From the Hip: If You Can't Take the Heat…

From The Hip


Every year, the “Dog Days” of summer get to me. When August arrives and the temperatures reach their pinnacle, I get an overwhelming feeling in my body that wants summer to end and winter to begin. It’s the time of year when my ski-blood boils as gear guides hit newsstands and ski shops stock their shelves with the year’s newest equipment. Maybe it’s the anticipation of carving the year’s first turns that gets the better of me. Or maybe I’m just tired of sweating.

Don’t get me wrong, I’m a huge golfer and I love summer. But in Colorado, golf is a year-round sport, and sunny, 65-degree winter days are the norm in the Front Range. So bring on the mountain snow.

This year, I’m especially excited for the ski season. After ample snowfall blessed the Rockies last year, anticipation for good snowpack is high. Hopefully, the snow gods will be kind to every mountain peak this winter.

I’m also excited for World Cup skiing. After breakout years from Bode Miller, Daron Rahlves, Kirsten Clark and Jonna Mendes, expectations are high for them and the U.S. Ski Team, whose alpine team and men’s team both finished third in the Nation’s Cup standings last year. Also, the drama builds as Hermann Maier returns for his first full season since his motorcycle accident. Will he return to “Herminator” dominance or just survive? Meanwhile, his teammate and rival, Stephan Eberharder returns for his 15th season to defend his Super G and Overall World Cup titles, which he narrowly won over Bode Miller (Dammit!). Can he hold off Bode for another season? Or will Miller become the first U.S. male skier since Phil Mahre in 1983 to win the Overall World Cup Title? It’ll be exciting to watch.

Moreover, I’m excited to enter this ski season 100 percent healthy. Last season, for the first time in my skiing career, I skied hurt. After surfing an avalanche in Alaska in April 2002, I dubbed myself “a social skier” and cruised the mountain groomers with an unassertive and gregarious attitude. It was fun, but skiing hurt is nothing like skiing healthy. I’m looking forward to attacking the mountain again. So be aware because I just might be on your tail.

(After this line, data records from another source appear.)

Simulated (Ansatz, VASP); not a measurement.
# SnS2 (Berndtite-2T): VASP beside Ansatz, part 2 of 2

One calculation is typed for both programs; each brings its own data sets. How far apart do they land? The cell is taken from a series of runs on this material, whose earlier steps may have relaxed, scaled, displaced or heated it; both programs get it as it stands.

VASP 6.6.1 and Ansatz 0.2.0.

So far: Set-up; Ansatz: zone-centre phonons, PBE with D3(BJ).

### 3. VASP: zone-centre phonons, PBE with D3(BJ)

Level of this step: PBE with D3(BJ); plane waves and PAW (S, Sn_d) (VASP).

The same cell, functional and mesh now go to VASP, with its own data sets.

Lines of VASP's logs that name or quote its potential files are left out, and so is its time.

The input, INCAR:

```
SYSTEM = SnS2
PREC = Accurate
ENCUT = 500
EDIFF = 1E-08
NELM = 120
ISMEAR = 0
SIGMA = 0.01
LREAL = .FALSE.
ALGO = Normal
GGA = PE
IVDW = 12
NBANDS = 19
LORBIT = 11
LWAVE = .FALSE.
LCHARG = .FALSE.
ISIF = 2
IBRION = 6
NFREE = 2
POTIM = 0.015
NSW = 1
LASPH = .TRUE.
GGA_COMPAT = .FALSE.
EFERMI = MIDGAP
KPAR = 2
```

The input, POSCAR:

Lastly, I’m excited to be involved with the best sport in the world for another season. Skiing isn’t a sport as much as it is a way of life. Our attitudes are dominated by weather, snow conditions and dreams of carving the perfect turn in the perfect environment. To me, it’s the closest thing to flying without leaving the ground.

So, fade out the sprinklers and spark up the snowguns. Pack up the fireworks and break out the avy charges. Get into shape and think of that first day on the slopes when you carve your first turn and feel free again. Bring on winter!